Last week was a "good news, bad news" kind of week for investors in Rocket Lab (RKLB 1.13%), given a pair of analyst notes.

First German megabank Deutsche Bank raised its price target on the former SPAC investment, now a bona fide space stock, to $15 per share. (Rocket Lab costs barely $6 per share today.) But then, just a few days later, ratings watcher TheFly reported that investment bank Stifel had lowered its price target on Rocket Lab -- also to $15.

It almost seems like a consensus is forming on Wall Street: Rocket Lab stock is worth $15 per share -- 150% more than it can be purchased for today.

Rocket Lab's Q2...and Q3 and Q4

What is it about Rocket Lab that inspired Wall Street banks to make this prediction?

In a word: Earnings -- or rather revenue.

Roughly one week ago, Rocket Lab reported its financial results for the second quarter 2022, and gave new guidance for the third quarter. So far this year, Rocket Lab has launched six missions to orbit successfully. That's as many as it launched in all of 2019 and 2021, and nearly as many as it launched in 2020, so the numbers were going to look good. But even knowing that, Rocket Lab's results were astounding.

Sales for the fiscal second quarter, which included three of the company's six launches, surged 392% in comparison to Q2 2021 (when Rocket Lab launched only one mission) -- to a quarterly record of $55.5 million.

As Rocket Lab keeps up the pace later this year, management is forecasting that Q3 2022 revenue will be even greater -- between $60 million and $63 million. (And if it maintains that pace through Q4, Rocket Lab should hit analyst estimates for this year's revenue: $219 million, according to data from S&P Global Market Intelligence).
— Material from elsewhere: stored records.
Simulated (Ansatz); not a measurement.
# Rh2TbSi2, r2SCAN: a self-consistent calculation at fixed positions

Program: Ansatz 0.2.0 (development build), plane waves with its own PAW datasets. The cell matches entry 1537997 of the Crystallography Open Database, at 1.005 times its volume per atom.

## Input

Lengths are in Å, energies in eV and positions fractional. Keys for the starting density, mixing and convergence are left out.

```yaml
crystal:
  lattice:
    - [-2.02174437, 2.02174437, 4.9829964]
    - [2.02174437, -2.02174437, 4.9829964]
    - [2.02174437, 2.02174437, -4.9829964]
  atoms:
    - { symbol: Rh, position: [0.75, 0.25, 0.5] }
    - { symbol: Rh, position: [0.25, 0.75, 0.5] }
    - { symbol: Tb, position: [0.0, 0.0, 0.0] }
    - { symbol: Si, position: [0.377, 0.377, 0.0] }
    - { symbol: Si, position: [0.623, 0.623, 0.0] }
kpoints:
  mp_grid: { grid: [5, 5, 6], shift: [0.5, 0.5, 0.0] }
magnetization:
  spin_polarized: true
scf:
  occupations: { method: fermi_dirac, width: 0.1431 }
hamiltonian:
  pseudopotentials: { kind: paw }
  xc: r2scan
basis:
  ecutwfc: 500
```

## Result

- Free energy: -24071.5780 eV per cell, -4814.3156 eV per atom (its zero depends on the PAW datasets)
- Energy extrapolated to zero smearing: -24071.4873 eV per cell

Enthusiasm burns hot, but burns out quickly

Encouraged by this prospect, investors immediately bid up Rocket Lab shares, which gained more than 21% on earnings day.

Unfortunately for long-term shareholders, though, investor enthusiasm burned out rather quickly, and Rocket Lab stock has been falling ever since. Indeed, by close of trading on Friday, the stock had given up all its post-earnings gains.

So what explains that delayed reaction to Rocket Lab's earnings?

Well, to begin with, there's the fact that Rocket Lab didn't actually earn anything in the second quarter. In fact, it hasn't actually earned anything, ever -- and analysts don't expect to see its first profit before 2025.

Why not? So far this year, Rocket Lab's sales are up 226% in comparison to the first half of 2021, but its cost of goods sold is up 242% -- which isn't a great way to grow profits. If there's any good news to report on the profits front, it's the fact that operating costs at the company grew "only" 145% -- so if revenue keeps outpacing operating-cost growth, there's at least a chance that Rocket Lab will prove analysts right and figure a way to turn a profit. But it's going to take time.

Make it up on volume

Rocket Lab's problem is simple: Launching small satellites to orbit atop small, expendable rockets simply isn't the most cost-efficient way to move mass into orbit. To earn better profit margins, it's more efficient to cram a lot of satellites into one really big rocket, and toss that up into orbit, delivering lots of payloads all in one go. (And if you can deliver your satellites with a cheap, reusable rocket, that's even better for margins.)

This is the route that Rocket Lab's privately owned rival SpaceX has chosen to go. From a purely economic perspective, it seems to work well for SpaceX, enabling that company to charge as little as one-sixth Rocket Lab's price to put a kilogram of payload into orbit, or to reap greater profit margins by charging more -- or both.

Luckily for Rocket Lab, though, it has a side business producing fatter profit margins than space launches. Rather than launching satellites to space, Rocket Lab's space systems division builds those satellites for its customers. And whereas Rocket Lab's launch division is still working toward profitability, space systems reached gross profitability back in 2020, and now is working to reach operating profitability.

As management noted in the earnings release, in Q2, the space systems business is already twice as big as Rocket Lab's rocket-launching business, generating 66% of company revenue in Q2, and is expected to account for 62% or 63% of revenue in Q3.

If Rocket Lab succeeds in hitting analyst sales targets this year, and turning profitable in 2025, it won't be because Rocket Lab has gotten better at building rockets. It'll be because of its space systems business.